System Evaluation Methods for Web Retrieval Tasks Considering Hyperlink Structure

Koji Eguchi
National Institute of Informatics
2-1-2 Hitotsubashi, Chiyoda-ku, Tokyo 101-8430, Japan
Keizo Oyama
National Institute of Informatics
2-1-2 Hitotsubashi, Chiyoda-ku, Tokyo 101-8430, Japan
Emi Ishida
National Institute of Informatics
2-1-2 Hitotsubashi, Chiyoda-ku, Tokyo 101-8430, Japan
Noriko Kando
National Institute of Informatics
2-1-2 Hitotsubashi, Chiyoda-ku, Tokyo 101-8430, Japan
Kazuko Kuriyama
Shirayuri College
1-25 Midorigaoka, Chofu-shi, Tokyo 182-8525, Japan


The authors conducted `Web Retrieval Task' ('NTCIR-3 WEB') from 2001 to 2002 at the Third NTCIR Workshop. In the NTCIR-3 WEB, they evaluated on searches using various types of user input, user models and document models. As the document data sets, they constructed 100- and 10-gigabyte document collections that were gathered from the `.jp' domain. The user input was given as query term(s), sentence, and document(s). They assumed two user models where comprehensive relevant documents are required, and where precision of the top-ranked results is emphasized. They also assumed several document models, such as a document as an individual page, and a document as a page set connected by hyperlinks. This paper discusses evaluation methods taking hyperlink structure into consideration, which is one of the distinctive proposals made in NTCIR-3 WEB. Through the evaluation results, they suggested that the link-based techniques perform effectively when short queries are input.

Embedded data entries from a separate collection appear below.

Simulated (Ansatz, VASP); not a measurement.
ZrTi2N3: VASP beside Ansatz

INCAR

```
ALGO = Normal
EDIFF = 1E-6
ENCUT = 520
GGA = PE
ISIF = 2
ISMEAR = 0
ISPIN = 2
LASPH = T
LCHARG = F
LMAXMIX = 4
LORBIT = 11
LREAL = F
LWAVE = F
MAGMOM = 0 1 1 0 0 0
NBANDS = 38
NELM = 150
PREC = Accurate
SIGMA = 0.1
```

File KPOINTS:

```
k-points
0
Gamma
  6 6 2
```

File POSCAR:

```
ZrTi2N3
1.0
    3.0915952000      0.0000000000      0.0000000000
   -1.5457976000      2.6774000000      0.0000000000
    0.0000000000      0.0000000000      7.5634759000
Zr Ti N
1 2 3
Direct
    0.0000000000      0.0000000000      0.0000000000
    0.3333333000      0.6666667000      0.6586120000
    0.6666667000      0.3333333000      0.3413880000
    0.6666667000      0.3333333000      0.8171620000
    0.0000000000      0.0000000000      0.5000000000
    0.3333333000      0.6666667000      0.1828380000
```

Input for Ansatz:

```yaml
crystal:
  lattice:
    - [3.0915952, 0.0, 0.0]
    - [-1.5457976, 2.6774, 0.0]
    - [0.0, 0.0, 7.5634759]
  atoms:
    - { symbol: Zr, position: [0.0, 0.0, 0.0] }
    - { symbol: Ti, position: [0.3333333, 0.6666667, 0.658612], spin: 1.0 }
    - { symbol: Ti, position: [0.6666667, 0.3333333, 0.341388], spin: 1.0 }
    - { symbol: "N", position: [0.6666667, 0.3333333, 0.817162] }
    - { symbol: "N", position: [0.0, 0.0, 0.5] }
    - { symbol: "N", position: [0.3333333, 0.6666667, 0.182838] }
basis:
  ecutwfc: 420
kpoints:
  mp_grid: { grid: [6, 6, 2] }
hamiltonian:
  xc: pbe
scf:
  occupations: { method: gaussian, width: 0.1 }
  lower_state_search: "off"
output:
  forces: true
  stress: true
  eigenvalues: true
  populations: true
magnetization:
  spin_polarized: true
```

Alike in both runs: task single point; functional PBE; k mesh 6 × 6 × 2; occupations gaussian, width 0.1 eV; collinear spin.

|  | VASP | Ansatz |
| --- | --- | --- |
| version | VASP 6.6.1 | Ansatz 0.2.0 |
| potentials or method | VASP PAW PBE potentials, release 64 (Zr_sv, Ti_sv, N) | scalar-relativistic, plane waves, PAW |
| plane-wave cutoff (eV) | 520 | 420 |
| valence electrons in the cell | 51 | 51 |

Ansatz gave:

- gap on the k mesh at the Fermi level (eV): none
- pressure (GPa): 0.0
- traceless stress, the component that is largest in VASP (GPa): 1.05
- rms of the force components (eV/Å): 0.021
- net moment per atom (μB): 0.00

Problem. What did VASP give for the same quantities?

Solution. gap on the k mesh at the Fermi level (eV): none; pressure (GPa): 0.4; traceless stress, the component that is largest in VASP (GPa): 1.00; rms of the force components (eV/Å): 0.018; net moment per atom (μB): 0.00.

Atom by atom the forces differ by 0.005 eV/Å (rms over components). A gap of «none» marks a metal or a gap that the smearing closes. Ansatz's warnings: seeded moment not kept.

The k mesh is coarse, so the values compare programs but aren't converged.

Evaluation methods, Test collections, Web information retrieval


This paper discusses evaluation methods considering hypelink structure, which were proposed in `NTCIR-3 WEB' [3,2,8]. In the NTCIR-3 WEB, we attempted to assess the retrieval effectiveness of Web search engine systems using a common data set, and to build re-usable test collections that are suitable for evaluating Web information retrieval systems. TREC Web Tracks [4] are well-known workshops that have an objective to research the retrieval of large-scale Web document data. They assessed the relevance only on information given in English text, not considering hyperlinks. The NTCIR-3 WEB was another workshop that used 100- and 10-gigabyte document data mainly gathered from the `.jp' domain. Relevance judgment was performed on the retrieved documents that were written in Japanese or English, partially considering hyperlinks. By considering the hyperlinks, not only `authority pages' but also `hub pages' [7] may be judged as relevant.


The NTCIR-3 WEB was composed of the following tasks for the two document data sets: (I) 100 gigabytes, and (II) 10 gigabytes, respectively.

(A) `Survey Retrieval Tasks' ((A1) `Topic Retrieval Task', (A2) `Similarity Retrieval Task')
(B) `Target Retrieval Task'
(C) `Optional Tasks' ((C1) `Search Results Classification Task', (C2) `Speech-Driven Retrieval Task')
We describe below the objectives and procedures of (A1) and (B), respectively, and have omitted the details of the other tasks [2,8].

The Survey Retrieval Tasks assumed the user model where the user attempts to comprehensively find documents relevant to his/her information needs. Three types of query were supposed: query term(s) and sentence as `Topic Retrieval Task', and query document(s) as `Similarity Retrieval Task'. The Topic Retrieval Task is similar to a traditional ad-hoc retrieval [4,6], and so ensures the reusability of the test collection. The participants in the Topic Retrieval Task had to submit at least two lists of their run results: that of the run using only the topic field of TITLE and that of the run using only DESC, which are mentioned in Section 3.2.

The Target Retrieval Task aimed to evaluate the effectiveness of the retrieval, supposing a user model where the user requires just one answer, or only a few answers. The precision of the highly ranked search results was emphasized in this study. The runs were evaluated using the 10 top-ranked documents retrieved for each topic. The mandatory runs were the same as those of the Topic Retrieval Task.


We constructed test collections that were suitable for evaluating Web information retrieval systems (`Web test collections'), and that were composed of: (i) the document set, (ii) the topics, and (iii) the list of relevance judgment results for each topic.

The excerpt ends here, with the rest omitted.